For many years, I have wanted to put together a system for keeping track of results in solving instances of various combinatorial optimization problems. This started back in the early 1990s when I was the coordinator for the DIMACS Challenge on Cliques, Coloring, and Satisfiability. This was pre-web, so everything was done via ftp and email. During that Challenge, David Johnson and I collected a large number of instances suitable for finding cliques and graph coloring (I also collected a number of satisfiability instances). Lots of people tried a number of methods on these instances, and they became the “DIMACS Instances”, and have appeared in many, many papers (the resulting DIMACS volume is by far my most referenced work).
In 2002, David and I joined with Anuj Mehrotra to run some further workshops with an emphasis on graph coloring. In 2008, a special issue of Discrete Applied Mathematics came out with ten or so papers from those workshops.
Throughout all this, I was not satisfied with the state of information. What were the best solutions around? Results were scattered throughout the literature, sometimes in hard-to-find places. Worse, there seemed to be some inconsistencies (feasible solutions with values better than lower bounds) and no clear way of determining where the fault lay. It was not enough for me to collect instances, I had to collect solutions, both values and colorings. And I had to be much more organized about tracking results. I was particularly interested in this since I do that for the Traveling Tournament Problem, and I think that has greatly increased interest in the problem.
But life is busy, and I never quite got around to putting the system together. When I spent a year in New Zealand, I did some work on it, but moved on to other things. I couldn’t get a doctoral student interested in it, so things kinda lay fallow.
A few days ago, the file I had on this churned to the top of the stack, and I refound the code I was working on. And, while I do have some really pressing things to do (both editorial and survey article writing), I have spent some time advancing the code. At this point, I think I can let the world see it, though it is a work in progress. I have grand plans for this, so I have called it ROIS: Registry for Optimization Instances and Solutions. Right now, all it has the results from some graph coloring papers along with the instances. As I move along, I will include finding cliques in graphs, the traveling tournament problem, and who knows what else. Now that the basic code is there, it is extremely easy to add in new problems.
There is a lot more to do. One key aspect that is not yet implemented is the ability to upload solutions and have them checked for correctness automatically. This clearly is a key component of the system and about the only way of keeping “wrong” results out. It is unclear how to handle lower bounds in the same way due to the lack of a succint certificate, but even handling one side is better than nothing. I also need to add lots of things for sorting columns in different ways, but that is all pretty trivial (a good project for lazy mornings).

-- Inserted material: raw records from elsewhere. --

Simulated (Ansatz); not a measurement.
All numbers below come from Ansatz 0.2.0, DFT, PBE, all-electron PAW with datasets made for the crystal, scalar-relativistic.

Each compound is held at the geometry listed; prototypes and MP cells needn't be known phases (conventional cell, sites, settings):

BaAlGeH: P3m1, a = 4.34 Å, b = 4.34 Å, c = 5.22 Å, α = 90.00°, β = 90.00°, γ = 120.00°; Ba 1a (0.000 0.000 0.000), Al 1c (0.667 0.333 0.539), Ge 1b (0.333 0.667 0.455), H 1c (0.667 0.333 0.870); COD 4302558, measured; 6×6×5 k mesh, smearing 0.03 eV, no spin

I’m entering in some of the published work now. Any comments you have on this would be very much appreciated.
Dear Mike,
perhaps you’ll be interested in what we call a PMS (Problem Management System) for the Course Timetabling problem. We developed such a system after the 2nd International Timetabling Competition (ITC-2007) with the same purposes as you mentioned in this post. We also published some papers about the ideas behind the PMS, e.g., Bonutti A., De Cesco F., Di Gaspero L., Schaerf A. “Benchmarking Benchmarking curriculum-based course timetabling: Formulations, data formats, instances, validation, and results” In PATAT-2008 (forthcoming in the PATAT special issue of AOR).
Such a website is a good idea and it could be useful for the TTP too.
Maybe you could merge it with Luca’s website and start a single reference website for the whole optimization community.
By the way, is there a good explanation of the graph coloring problem and its dataset available online?